Renewed opposition by two leading House Republicans to the idea of letting the Securities and Exchange Commission charge investment advisers for their examinations signals long odds for user-fee legislation next year.
House Financial Services Chairman Jeb Hensarling, R-Texas, and Rep. Scott Garrett, R-N.J., chairman of the panel's capital markets subcommittee, told SEC Chairman Mary Jo White in a Nov. 24 letter that user fees would “impose significant new costs” on advisory firms, would be “passed along to their customers” and would have a “disproportionate impact on small- and midsize registered investment advisers.”
The lawmakers said the agency should “reallocate existing SEC resources” to increase adviser exams.
“The SEC's willingness to solve its own problems rather than seek additional appropriations or the authority to impose new fees would be a welcome development,” Mr. Hensarling and Mr. Garrett wrote.
The lawmakers' reiteration of their opposition highlights the steep climb a user-fee bill authored by Rep. Maxine Waters, D-Calif., ranking member of the House Financial Services Committee, would have next year, if she reintroduces it in the new Congress next year. Her current measure secured only one GOP cosponsor.
The situation has one adviser advocate throwing in the towel on the user-fee idea.
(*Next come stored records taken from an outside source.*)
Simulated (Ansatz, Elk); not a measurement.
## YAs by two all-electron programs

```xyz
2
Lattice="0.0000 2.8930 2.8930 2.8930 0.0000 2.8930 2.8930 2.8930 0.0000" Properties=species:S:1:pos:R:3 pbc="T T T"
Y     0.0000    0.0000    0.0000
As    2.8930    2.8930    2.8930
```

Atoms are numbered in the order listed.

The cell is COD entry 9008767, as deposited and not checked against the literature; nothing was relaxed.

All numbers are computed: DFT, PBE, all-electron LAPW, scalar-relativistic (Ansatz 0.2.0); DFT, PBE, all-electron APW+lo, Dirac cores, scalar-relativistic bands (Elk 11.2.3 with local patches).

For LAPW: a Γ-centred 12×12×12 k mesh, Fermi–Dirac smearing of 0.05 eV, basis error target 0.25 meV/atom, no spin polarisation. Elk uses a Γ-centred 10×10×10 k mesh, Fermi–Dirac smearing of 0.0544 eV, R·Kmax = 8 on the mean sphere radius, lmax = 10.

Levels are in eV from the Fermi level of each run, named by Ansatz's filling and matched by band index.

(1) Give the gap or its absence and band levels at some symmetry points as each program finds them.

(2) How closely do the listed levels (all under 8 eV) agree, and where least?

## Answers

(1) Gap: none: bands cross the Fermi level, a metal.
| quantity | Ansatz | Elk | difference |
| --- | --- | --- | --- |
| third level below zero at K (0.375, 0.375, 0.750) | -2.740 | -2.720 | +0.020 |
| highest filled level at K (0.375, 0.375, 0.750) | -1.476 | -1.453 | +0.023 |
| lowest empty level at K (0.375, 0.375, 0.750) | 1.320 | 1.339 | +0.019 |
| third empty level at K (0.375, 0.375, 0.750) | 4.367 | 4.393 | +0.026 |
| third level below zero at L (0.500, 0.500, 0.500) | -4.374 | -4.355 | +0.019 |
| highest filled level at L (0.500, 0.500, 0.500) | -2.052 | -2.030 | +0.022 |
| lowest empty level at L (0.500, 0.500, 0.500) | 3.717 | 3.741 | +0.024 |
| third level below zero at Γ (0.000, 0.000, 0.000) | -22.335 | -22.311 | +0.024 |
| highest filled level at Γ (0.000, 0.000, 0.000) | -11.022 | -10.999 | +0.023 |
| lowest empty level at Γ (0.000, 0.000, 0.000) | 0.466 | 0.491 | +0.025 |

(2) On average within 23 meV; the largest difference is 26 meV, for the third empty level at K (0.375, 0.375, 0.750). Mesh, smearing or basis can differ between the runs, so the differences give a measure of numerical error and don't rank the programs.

“I don't see a clear path forward on that one, regardless of merit,” Skip Schweiss, managing director of adviser advocacy at TD Ameritrade Institutional, wrote in an email. “So I think it's time to move on to other, more politically viable options.”
The Investment Adviser Association, which sent the lawmakers' letter to its membership on Tuesday, still backs the user-fee approach. But Neil Simon, IAA vice president for government relations, acknowledged that a bill will be a tough sell next year in a House that will have a strengthened Republican majority.
“It certainly suggests that we have a heavy lift in the House,” Mr. Simon said. “The Senate is an entirely different chamber.”
The Senate will have a Republican majority next year as well, following a strong GOP showing in last month's elections. It's unclear whether the leaders of the Senate Banking Committee will have the appetite to push a user-fee bill that is strongly opposed by Mr. Hensarling and Mr. Garrett.
Their letter comes as Congress wrestles with the federal budget during the lame-duck session of Congress. Legislators must approve a budget — including an appropriation for the SEC — for the current fiscal year to keep the government open after Dec. 11.
A so-called omnibus budget or a continuing resolution would likely keep SEC funding near its current level, hundreds of millions of dollars below what it says it needs to increase adviser exams substantially. In fiscal 2014, the agency examined 10% of the more than 11,000 registered investment advisers.
Mr. Hensarling and Mr. Garrett said the SEC should shift funding from private fund examinations and broker-dealer oversight to investment adviser monitoring. They also said the agency should consider authorizing a third-party examiner for advisers.
Although the IAA is skeptical of a third-party examiner, saying one should only be used to augment SEC exams rather than substitute for them, it does have some common ground with the lawmakers.
“We agree that the SEC should explore the reallocation of resources,” Mr. Simon said. “We disagree on the efficacy of user fees as a policy solution.”